Dick is just down the road a bit so I know him pretty well, but we hardly ever see each other any more. I used his camber plates, spherical bearings and had Eli put together my first coilovers when I was building the GTI as a rally car. Eli set me up with 10" 300F/200R which never made it to the first stage. For gravel I quickly learned the standard formula with the A2 was softer. Front springs around 225-250, rear 150-180, no front bar and the stock rear bar. Longest springs you can fit over the shocks (I used 14"). Seems keeping the tires on the ground is way more important than maintaining camber or corner to corner weight transfer. I have used the 10" springs a lot though. The New England Hillclimb Association clubs (SCCV, SCCNH, KSCC) put on about 8 events each summer and I was encouraged to participate by Shine as well as the chief rally scrutineer for the RA (was SCCA) in the northeast, Don Taylor. So I put those 300/200 springs on along with a set of Victoracers and took the rally car hillclimbing several times a year. It wasnt hugely competitive because of the weight and limited suspension tuning, but it was hugely fun, and very inexpensive. Swap the springs and tires, lower the car, align and corner balance it and it was good to go.
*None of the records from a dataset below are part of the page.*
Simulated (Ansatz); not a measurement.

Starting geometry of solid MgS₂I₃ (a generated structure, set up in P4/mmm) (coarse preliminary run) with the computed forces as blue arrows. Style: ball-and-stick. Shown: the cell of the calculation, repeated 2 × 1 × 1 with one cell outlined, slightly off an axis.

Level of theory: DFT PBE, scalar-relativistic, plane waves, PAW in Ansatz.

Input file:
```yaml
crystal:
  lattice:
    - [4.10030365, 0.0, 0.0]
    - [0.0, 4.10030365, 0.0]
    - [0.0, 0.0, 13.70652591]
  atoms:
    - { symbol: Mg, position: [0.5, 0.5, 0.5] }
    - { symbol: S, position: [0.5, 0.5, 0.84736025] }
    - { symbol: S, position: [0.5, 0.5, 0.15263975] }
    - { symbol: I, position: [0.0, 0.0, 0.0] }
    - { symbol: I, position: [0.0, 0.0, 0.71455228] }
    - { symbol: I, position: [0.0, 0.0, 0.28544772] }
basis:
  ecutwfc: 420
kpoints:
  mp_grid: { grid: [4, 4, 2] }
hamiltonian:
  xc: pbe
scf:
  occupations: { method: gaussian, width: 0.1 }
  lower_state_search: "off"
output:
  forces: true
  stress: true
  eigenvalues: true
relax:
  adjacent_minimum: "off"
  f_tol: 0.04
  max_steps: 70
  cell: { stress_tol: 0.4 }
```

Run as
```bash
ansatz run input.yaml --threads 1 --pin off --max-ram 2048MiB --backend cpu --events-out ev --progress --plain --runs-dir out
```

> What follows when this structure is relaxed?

Rally events have gotten too expensive for a guy like me who is partially retired, so I decided I would strip the rally bits off the car to cut the unnecessary weight a bit and just do hillclimbs. I think the 300/200 springs are a pretty good fit for most mountains because while paved they tend to be...well, mountain roads with heaves, patches and broken pavement. The springs need to be stiff enough to not bottom out too much but not so stiff as to punt the car into the trees because there is a frost heave at the apex of a fast turn. I was warned away from overly stiff springs by a few VERY experienced and successful hillclimbers and overthe last 3 years have seen second hand what can happen to one of these if theowner gets to carried away with spring rate while looking for another second per mile. My car feels well controlled and balanced but even with 4 degrees of camber I still put more heat in the outsides of the tires than insides so figure there is some room for a better contact patch allowing a slightly narrower (and potentially faster) tire with similar cornering grip.
I decided that over this winter I would improve the handling a notch by getting the camber under better control. I was pointed to this forum by a former GTI IT racer. Based on reading what road racers were using I saw a few approaches to this that went from very stiff springs and no swaybars to quite soft springs and huge bars. The common wisdom in all is higher rear wheel rates relative to the front compared to stock. Not unlike the rally setup. I began looking for some golden ratio (a number) that racers regardless of desire for suspension stiffness might approach for balance and presumably quick times, but found a very wide range instead. The major piece of data I am lacking is consistent swaybar rate information. When I decided to measure mine as a starting point, I quickly saw it was off by a factor of 2 when compared to what Per published. Dick promised to get back to me a couple weeks ago with some info but he has been tied up with events and I have been working for a change so havent the time to bug him in person. My springs are soft by road race standards but likely pretty close to as stiff as I can stand them, I figured to work mainly on swaybars. Without a lot of quantative data to work with I decided to start cheap with the OEM front bar (15mm on the 86-87 GTI by the way) mounted in urethane bushings and something similar in terms of increase in the rear (both interms of being cheap and in terms of % increase of wheel rate). Seemed like the 3/16" plate offered me the cheapest avenue and frankly the lack of data wasnt much different than for the $200-400 bars. The rear plate went on first and has been measured. I just completed refurbing the front and installed the stock bar again (I swapped out the armored rally control arms for lighter seam welded units and put in fresh spherical bearings, plus I cleaned up the old swaybar, installed the new swaybar bushings and rebuilt the endlinks). I havent measured the front bar rate yet but plan to tomorrow if the storm outside doesnt have EVERY leaf down in the gutters and yard by then.